Paul and the Mystery of God
Of the roughly 28 occurrences of mystērion in the New Testament, about 21 come from the letters attributed to Paul. No other New Testament writer comes close. The word is central to Paul's theology in a way that it is not for any other apostle, and understanding why this is so opens up a crucial window into how Paul understood the gospel itself.
Why Paul?
Paul's unique role in early Christianity helps explain his affinity for the word. He was the apostle to the Gentiles (Galatians 2:7-8), which meant he was living proof of the very mystery he preached. The idea that Gentiles would be included as full members of God's people — not as converts to Judaism, but as Gentiles who were grafted in through faith in Christ — was the mystery of Christ that Paul considered himself specially commissioned to announce.
Paul also came to faith through a direct, unexpected revelation on the road to Damascus (Acts 9). This experience of receiving truth through divine disclosure rather than human teaching shaped how he thought about knowledge, truth, and the gospel. When he says that the mystery was "made known to me by revelation" (Ephesians 3:3), he is not speaking abstractly.
Paul's Core Claim
At its heart, Paul's use of mystērion rests on a single theological claim: God had a plan before the foundation of the world, He kept it hidden for ages, and He has now made it known through Christ and the apostolic preaching. This three-part pattern — planned, hidden, revealed — runs through virtually every passage where Paul uses the word.
"...the mystery hidden for ages and generations but now revealed to his saints. To them God chose to make known how great among the Gentiles are the riches of the glory of this mystery, which is Christ in you, the hope of glory."— Colossians 1:26-27 (ESV)
This pattern is explored in detail at The Mystery Hidden for Ages.
The Mysteries Paul Identifies
Paul applies the word mystērion to several distinct but related revealed truths:
- The mystery of Christ — that Gentiles are fellow heirs, members of the same body (Ephesians 3:4-6). See The Mystery of Christ.
- The mystery of the gospel — the message of salvation itself as the power of God (Ephesians 6:19, Romans 16:25). See The Mystery of the Gospel.
- The mystery of God's will — God's plan to unite all things in heaven and on earth under Christ (Ephesians 1:9-10). See The Mystery of God's Will.
- The mystery of the resurrection — that believers will be transformed, both the living and the dead (1 Corinthians 15:51). See The Mystery of the Resurrection.
- The mystery of marriage — the union of husband and wife as a picture of Christ and the church (Ephesians 5:32). See The Mystery of Marriage.

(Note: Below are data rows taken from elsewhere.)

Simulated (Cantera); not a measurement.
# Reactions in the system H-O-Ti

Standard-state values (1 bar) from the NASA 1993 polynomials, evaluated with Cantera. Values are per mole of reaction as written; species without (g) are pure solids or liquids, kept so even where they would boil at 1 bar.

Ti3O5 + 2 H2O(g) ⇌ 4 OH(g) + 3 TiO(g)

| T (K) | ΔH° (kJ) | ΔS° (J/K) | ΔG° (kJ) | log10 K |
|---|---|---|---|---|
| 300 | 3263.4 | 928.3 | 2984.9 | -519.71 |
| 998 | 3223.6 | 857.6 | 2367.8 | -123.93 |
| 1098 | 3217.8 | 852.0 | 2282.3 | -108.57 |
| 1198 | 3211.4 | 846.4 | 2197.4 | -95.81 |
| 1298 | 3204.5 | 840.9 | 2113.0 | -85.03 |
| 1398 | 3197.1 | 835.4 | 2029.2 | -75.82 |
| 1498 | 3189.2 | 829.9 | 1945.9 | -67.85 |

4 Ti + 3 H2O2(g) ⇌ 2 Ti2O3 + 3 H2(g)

- The mystery of Israel's hardening — a partial hardening until the fullness of the Gentiles comes in (Romans 11:25). See The Mystery of Israel's Hardening.
- The mystery of lawlessness — the secret working of evil that is already present (2 Thessalonians 2:7). See The Mystery of Lawlessness.
- The mystery of godliness — the incarnation, vindication, and proclamation of Christ (1 Timothy 3:16). See The Mystery of Godliness.
Stewards, Not Inventors
Paul was careful to frame himself not as the inventor of these truths but as their steward. In 1 Corinthians 4:1, he writes: "This is how one should regard us, as servants of Christ and stewards of the mysteries of God." The mysteries did not originate with him. They originated with God. Paul's role was to receive, guard, and proclaim. See Stewards of the Mysteries of God for more on this concept.
Mystery and Wisdom
In 1 Corinthians 2:6-8, Paul connects mystērion to "God's wisdom, secret and hidden, which God decreed before the ages for our glory." Here the mystery is not just a piece of information but a form of wisdom that the "rulers of this age" did not understand. Had they understood it, Paul says, "they would not have crucified the Lord of glory." This is among the most theologically dense uses of the word in the entire New Testament and underscores the idea that God's mystery is not merely informational but salvific.
Paul's Relationship to Jesus' Usage
Jesus used the word mystērion only once, in the Synoptic Gospels, when he told the disciples that "the mystery of the kingdom" had been given to them (Mark 4:11). Paul never directly quotes this saying, but his theology of mystery builds naturally on it. Where Jesus introduced the concept of revealed kingdom truth, Paul expanded it into a full theology of God's redemptive plan. See Did Jesus Use the Word Mystery?
Paul's Relationship to Daniel
The Old Testament background for mystērion comes primarily from Daniel 2, where the Aramaic word rāz is used for the hidden meaning of Nebuchadnezzar's dream. Daniel's insistence that "there is a God in heaven who reveals mysteries" (Daniel 2:28) is echoed throughout Paul's letters. Paul almost certainly drew on this tradition. See Mystery in the Old Testament for the full background.